Zero trust flips the script on traditional security approaches. Instead of creating a “perimeter” around your infrastructure, implicitly trusting those inside the perimeter, ZTA creates an inherently secure internal and external environment:

  1. No implicit trust is granted to users or devices based on location (either internal or external).

  2. Every access request is fully authenticated, authorized, and encrypted.

  3. Strict access controls with least-privilege principles are applied. Every role effectively starts from “no access.”

  4. Continuous monitoring and validation of security posture is part of the system.

I’ve written about the value of adopting Zero Trust Architecture in the Delivery Playbook chapters on delivery processes & tools and security & governance. ZTA has now become the best — and likely only viable — approach to security.

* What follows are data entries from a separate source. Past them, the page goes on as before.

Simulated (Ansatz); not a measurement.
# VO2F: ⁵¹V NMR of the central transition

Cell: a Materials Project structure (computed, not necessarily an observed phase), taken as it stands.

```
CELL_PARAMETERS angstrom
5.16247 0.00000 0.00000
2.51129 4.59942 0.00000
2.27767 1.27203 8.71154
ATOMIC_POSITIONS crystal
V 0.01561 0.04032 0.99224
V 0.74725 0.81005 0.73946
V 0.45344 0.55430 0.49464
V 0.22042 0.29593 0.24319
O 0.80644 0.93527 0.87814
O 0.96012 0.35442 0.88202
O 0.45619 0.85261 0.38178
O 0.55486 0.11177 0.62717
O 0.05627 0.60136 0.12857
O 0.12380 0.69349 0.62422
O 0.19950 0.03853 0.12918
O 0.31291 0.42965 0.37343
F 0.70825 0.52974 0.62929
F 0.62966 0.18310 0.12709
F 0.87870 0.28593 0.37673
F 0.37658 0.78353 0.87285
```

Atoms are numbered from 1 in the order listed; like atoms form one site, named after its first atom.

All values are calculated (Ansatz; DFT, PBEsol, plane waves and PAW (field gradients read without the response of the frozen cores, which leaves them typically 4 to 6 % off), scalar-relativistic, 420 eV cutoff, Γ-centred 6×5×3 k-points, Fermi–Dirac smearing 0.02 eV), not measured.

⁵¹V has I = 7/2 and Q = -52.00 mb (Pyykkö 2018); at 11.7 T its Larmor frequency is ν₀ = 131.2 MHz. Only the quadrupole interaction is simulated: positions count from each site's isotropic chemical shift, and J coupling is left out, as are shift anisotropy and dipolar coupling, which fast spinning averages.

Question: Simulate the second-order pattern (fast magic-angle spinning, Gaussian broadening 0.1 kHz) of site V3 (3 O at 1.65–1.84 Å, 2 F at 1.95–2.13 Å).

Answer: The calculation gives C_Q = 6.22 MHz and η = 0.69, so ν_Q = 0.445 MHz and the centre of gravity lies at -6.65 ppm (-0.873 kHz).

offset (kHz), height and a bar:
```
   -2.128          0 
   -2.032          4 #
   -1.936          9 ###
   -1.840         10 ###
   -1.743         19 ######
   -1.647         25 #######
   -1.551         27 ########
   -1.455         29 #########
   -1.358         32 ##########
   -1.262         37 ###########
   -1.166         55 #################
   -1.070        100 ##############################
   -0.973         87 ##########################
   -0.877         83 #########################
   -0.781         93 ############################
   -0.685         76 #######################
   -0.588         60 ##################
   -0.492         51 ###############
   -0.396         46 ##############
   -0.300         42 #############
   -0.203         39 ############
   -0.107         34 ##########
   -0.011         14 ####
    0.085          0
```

Alper Kerman, a security engineer and project manager for the National Cybersecurity Center of Excellence, describes it like this:

You could be working from an enterprise-owned network, a coffee shop, home or anywhere in the world, accessing resources spread across many boundaries, from on-premises to multiple cloud environments. Regardless of your network location, a zero trust approach to cybersecurity will always respond with, “I have zero trust in you! I need to verify you first before I can trust you and grant access to the resource you want.” Hence, “never trust, always verify” — for every access request!4

That mandatory verification step is the key. Every access request is thoroughly evaluated, dynamically and in real time, against access policies, up-to-date credentials, and specific device and service priveleges. Observable behavior and environmental conditions are also considered, bringing active threat monitoring and response into the equation.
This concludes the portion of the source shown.